I remember the first time I heard that a stage adaptation of one of my favourite books, The Curious Incident of the Dog in the Night Time (or ‘Curious Incident’ for short) by Mark Haddon, was in the works. It was 4 years ago in May, to be exact, and the show was set to open that August. I was at uni with very minimal funds, so getting to the theatre wasn’t easy, but ever since then it’s been right at the top of my theatre wish list.
I read the book when I was younger and completely fell in love with it. So much so, in fact, that the pages all fell out and I had to throw my copy away! I’m always a little apprehensive when something I love is being adapted, but – with the show having won 7 Oliviers and 5 Tony Awards – I was pretty sure it was going to be amazing. And how right I was!
I was surprised with a weekend away to London and tickets to see Curious Incident by my lovely girlfriend Helen, after having a pretty stressful week and just needing some time to ourselves. We stayed in the Z hotel near Victoria station which was ridiculously cute – the staff were all lovely, the bed was so comfy, and most importantly there was a free cheese and wine buffet. A FREE BLOODY CHEESE AND WINE BUFFET. I was in my element! We decided to avoid public transport completely and walk everywhere all weekend, which I highly recommend. It’s much less effort than you’d expect, and we got to see so many little bits of London that we’d have missed otherwise!

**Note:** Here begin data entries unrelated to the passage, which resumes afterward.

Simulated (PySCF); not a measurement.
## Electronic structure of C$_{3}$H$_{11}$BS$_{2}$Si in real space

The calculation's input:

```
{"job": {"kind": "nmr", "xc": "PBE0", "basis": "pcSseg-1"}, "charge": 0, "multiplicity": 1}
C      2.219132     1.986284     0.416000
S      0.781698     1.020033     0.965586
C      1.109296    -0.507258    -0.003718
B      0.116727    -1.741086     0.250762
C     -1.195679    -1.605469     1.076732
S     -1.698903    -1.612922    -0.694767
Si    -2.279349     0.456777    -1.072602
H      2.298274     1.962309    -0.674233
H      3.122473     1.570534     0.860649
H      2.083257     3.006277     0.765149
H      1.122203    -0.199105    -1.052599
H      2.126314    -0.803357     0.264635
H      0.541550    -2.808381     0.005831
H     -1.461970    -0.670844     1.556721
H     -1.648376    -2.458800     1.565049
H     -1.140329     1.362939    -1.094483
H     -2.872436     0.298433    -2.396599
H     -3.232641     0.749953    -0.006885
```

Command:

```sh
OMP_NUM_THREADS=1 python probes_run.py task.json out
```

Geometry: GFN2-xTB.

After a morning of wandering, we went to the Saturday matinee showing. I was immediately taken by the fascinating set design – a giant 3D cube marked with coordinates and equipped with changing LED lights, which would later serve as an interactive chalkboard, train station set, a map of London, the night sky, 3D staircase, prop-passer-througher (the technical term, I’m sure) and so many other things. The story is based very much around the human mind, and it was so clever how the stage itself seemed to embody this – with its many functions and processes.
Christopher, the story’s protagonist, has autism, and I was very impressed with the way this was portrayed both accurately and sensitively by Thomas Dennis, who is actually the role’s understudy. In fact, all of the acting was phenomenal, and the show gave a fantastic insight into the psychological conditions like autism. The minimalism and immersiveness let you truly empathise with Christopher’s thought processes, and offered an interesting perspective on how our brains function. What I really enjoyed was how it kept exactly to the book’s narrative, with most of the dialogue lifted straight from its pages. It was exactly what I, as a huge fan of the story, was hoping for!
We finished our weekend with an amazing Thai curry, some violet & pistachio macaroons, and one final walk through London. I had the best time, and it’s made me realise how much I love the theatre. Obviously I hadn’t forgotten (I listen to musicals soundtracks every day – there’s nothing like a bit of Les Miserables to add a touch of drama to your commute!), but I’ll definitely be making more time to actually get to see shows from now on. It was just the loveliest way to spend a Saturday.
Have you seen or read Curious Incident? Did you love it as much as I did?